With more and more stores electing to do their trade online, it’s become an incredibly competitive and highly stressful retail environment. For those operating brick-and-mortar retail shopfronts, it’s become more important than ever to provide a meaningful, enticing store which offers shoppers an excuse to visit over the convenience of online retail.

Featured below are four ideas on how to capture maximum customer appeal and retention through the design of your storefront.

Come Alive

Neon signs provide movement, colour, texture and a fun, modern edge to your shopfront. They’re an inexpensive and classic way to direct visual attention to your store, while also being cost effective to install and operate. Neon signs can convey a range of different aesthetic styles, as well as interpreting and representing important information.

An example of a memorable and effective neon sign is the Skipping Girl Vinegar sign in Richmond, Melbourne. It is so well known and treasured that it has been replaced multiple times due to public outcry. Other than reinforcing brand recognition (the sign is arguably more well known than the product), it’s a playful and well-remembered image which has stood the test of time.

Be Playful With Promotion

If you’ve ever been trapped in a modern shopping centre, one of the first things you would have noticed would have been that, after a while, most shops blend into one another. Unless there is something particularly outstanding or memorable about a particular shop, it will blend into its environment.

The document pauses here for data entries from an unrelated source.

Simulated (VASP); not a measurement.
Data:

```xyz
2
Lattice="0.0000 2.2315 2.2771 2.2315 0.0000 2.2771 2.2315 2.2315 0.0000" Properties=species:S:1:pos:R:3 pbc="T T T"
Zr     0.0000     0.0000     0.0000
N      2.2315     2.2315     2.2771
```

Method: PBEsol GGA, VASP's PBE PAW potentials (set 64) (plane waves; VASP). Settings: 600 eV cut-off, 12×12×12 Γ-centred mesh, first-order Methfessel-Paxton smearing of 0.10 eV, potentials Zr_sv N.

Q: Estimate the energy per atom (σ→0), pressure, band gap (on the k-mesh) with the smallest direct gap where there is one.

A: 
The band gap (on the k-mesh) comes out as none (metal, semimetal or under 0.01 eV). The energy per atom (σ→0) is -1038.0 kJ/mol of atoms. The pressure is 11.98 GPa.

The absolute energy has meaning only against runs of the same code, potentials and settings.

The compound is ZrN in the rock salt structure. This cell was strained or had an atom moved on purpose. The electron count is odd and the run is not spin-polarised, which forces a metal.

A memorable, enticing shopfront uses colours, shapes and textures to their best advantage, and finds a way to draw potential customers in by differentiating their self from their surroundings. In order to do this, you will need to be playful. Use your imagination and make your products and services come alive. This can be achieved by using such standout marketing tools as lightboxes, panel signs and fabricated lettering, as these give your store a standout quality that will surely draw the eye of potential buyers.

Use the iconic Australian love of the ‘big things’ (the big banana, the big merino, the big prawn) as an example of how to playfully persuade your customers into remembering and supporting you.

Good Press

If you’re fortunate enough to have been reviewed or mentioned favourably in the media, don’t be afraid to display or capitalise on this exposure. Smart businesses use exposure to lend their business an air of authenticity and prestige. As an example, let’s imagine a restaurant which has been featured in a Lonely Planet guidebook. This restaurant can photocopy and enlarge the feature and place it in their window, with a larger sign noting ‘as featured in Lonely Planet’.

Providing a differentiation and reference point for potential customers may be all that’s required to increase foot traffic to your storefront. If you can find a way to present this information in a visually compelling and more interesting manner, then that’s even better. Offering and advertising some type of discount to customers who have noticed a mention or review in the media is another way to generate more customers.

Put Your Best Foot Forward

This may seem overly simplistic, but if you want your shopfront to look its best, put forward your best wares. Do you have an exciting or particularly covetable new product line? Does your store sell something that is specialised or otherwise hard to find? Hiding your most sought after items tucked away in the back is only going to lose you potential customers.

Display your best and most specialised products front and centre.

Customers seeking special items will be automatically drawn to and alerted to your display of wanted wares, and this is sure to increase foot traffic as a result.

In the end, no matter which retail sector you operate in or what your customer base consists of, don’t be afraid to stand out. Bland businesses offer nothing new to an already crowded retail landscape – and in that landscape, you want to be a landmark and not landfill.